Re: Normalization Form KC for Linux

From: Frank da Cruz (fdc@watsun.cc.columbia.edu)
Date: Mon Aug 30 1999 - 15:22:49 EDT


> Maybe I really should shut up... I guess I'm bitterly disappointed in how
> the Unix and Posix community has not grasped the Unicode textual concepts
> and progressed or led the way in all of this. The community seems so
> insular and fossilized, when there are so many good things about Unix that
> have been poorly imitated by other popular platforms. These days the
> industry is moving right along doing all kinds of interesting display and
> many scripts & languages, while the academic Unix (and Posix) folks are
> complaining that it's too hard or can't be done at all.[1]
>
I think this is reflective of the overall situation with computing today.
You can only change what you can control. In a monolithic environment like
Windows or the Macintosh, a single company has control and can do what it
likes, but perhaps more to point, these are closed boxes in which the
application has more or less direct access to the keyboard, screen, fonts,
and font info -- all the pieces of the puzzle.

Contrast this with Unix. First of all (obviously) there is not just one
Unix, but many of them (the UNIX C-Kermit makefile alone currently contains
about 500 targets). Nobody controls all this. Each vendor goes their own
way at their own pace. The many well-known utilities (command-line or
"video") have long since "forked". The existing code base is staggering,
and most of it is nondisclosed (Linux, *BSD, etc, are the exception (to
"nondisclosed", if not to "forked")).

Makers of third-party applications for Unix (and VMS, etc), if they want to
move forward, can't (in most cases) depend on the underlying platforms for
assistance. Even when they can, such assistance is inconsistent, forcing
them to develop their own portable tools and libraries, which tend to meet
their immediate needs but fall short of Nirvana.

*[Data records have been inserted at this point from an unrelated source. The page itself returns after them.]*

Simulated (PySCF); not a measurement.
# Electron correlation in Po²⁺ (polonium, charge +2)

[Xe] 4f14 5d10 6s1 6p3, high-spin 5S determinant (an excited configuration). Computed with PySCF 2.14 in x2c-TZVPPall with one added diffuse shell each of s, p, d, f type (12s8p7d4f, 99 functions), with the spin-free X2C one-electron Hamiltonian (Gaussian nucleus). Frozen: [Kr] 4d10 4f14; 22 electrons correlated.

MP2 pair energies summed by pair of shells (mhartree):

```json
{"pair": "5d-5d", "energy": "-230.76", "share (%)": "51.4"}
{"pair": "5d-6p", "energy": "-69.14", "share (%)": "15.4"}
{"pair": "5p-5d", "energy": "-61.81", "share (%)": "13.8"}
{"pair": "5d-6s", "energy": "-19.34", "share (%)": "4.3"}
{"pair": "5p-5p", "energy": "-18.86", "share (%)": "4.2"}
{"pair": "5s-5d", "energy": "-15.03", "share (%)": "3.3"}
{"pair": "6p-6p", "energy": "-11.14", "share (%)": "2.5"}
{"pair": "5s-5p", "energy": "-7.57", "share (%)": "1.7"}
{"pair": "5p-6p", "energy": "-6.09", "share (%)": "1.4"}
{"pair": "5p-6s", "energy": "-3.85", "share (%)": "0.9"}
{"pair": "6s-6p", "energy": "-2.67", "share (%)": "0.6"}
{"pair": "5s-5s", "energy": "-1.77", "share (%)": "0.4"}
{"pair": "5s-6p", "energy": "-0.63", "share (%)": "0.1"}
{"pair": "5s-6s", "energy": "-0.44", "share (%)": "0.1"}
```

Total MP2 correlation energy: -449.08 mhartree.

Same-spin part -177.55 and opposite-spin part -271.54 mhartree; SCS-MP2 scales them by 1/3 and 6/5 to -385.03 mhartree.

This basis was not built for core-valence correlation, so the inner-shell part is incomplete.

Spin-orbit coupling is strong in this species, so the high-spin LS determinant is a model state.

Perhaps more to the point, however, is the fact that Unix (and VMS and other
"traditional" platforms) are open to many kinds of access: the workstation
console, usually some sort of GUI (also on the console), X (on the console
or from a remote X server), and then plain old character-mode remote access
via modem, Telnet, Rlogin, X.25 PAD, and the like. The latter mode, which
is branded "legacy" as if it had no value or place in the modern world, is
(I like to maintain, and I think with good reason) seeing wider use now than
ever before and although many wish it would go away, others would like to
stay active in this area and serve the people who depend on it, not only for
old time's sake, but also because it is a legitimate, viable, and open form
of access that everybody should be able to fall back upon as the the more
advanced and "interesting" forms change out from under them with bewildering
speed.

When access is this open -- which is a *good* thing -- no particular entity
has control over the user interface. It is a matter of coordinating the
behavior of intrinsically unrelated processes. So questions come up here
that never bother us when we are writing (say) a word processor. Which
end handles bidirectionality of Hebrew? Which end is responsible for the
detailed appearance of the screen? And now the questions of pre- and de-
composition.

Makers of third party applications only control one piece. The underlying
platform is likely not to have any Unicode support at all (VMS, most UNIXes,
IBM mainframes, etc), so the extent to which we support Unicode in our
applications depends on the hosts that we access with them. In the case of
terminal emulation (xterm, Kermit, etc), if the host is not executing any
form of BIDI algorithm, or ensuring some canonical form for composed
characters, etc (since it is totally ignorant of such matters), it does not
necessarily follow that the terminal must compensate, since for applications
where the screen is treated as a matrix of boxes in which the location of
different items must be known and fixed (and this can include dumb scrolling
applications that display text in columns), the host and terminal must
cooperate.

ISO 10646 includes the concepts of levels of compliance, including
Implementation Level 1 in which combining characters are not allowed.
Unicode Normalization Form C tends to amount to the same thing. If these
"subsets" were not to be used, they shouldn't have been defined. But in
fact, I believe they are useful in open-access environments where control is
distributed among "loosely cooperating" processes. Perhaps there is indeed
a tradeoff between open access and the ability to support complex scripts --
if not in theory, then almost certainly in practice.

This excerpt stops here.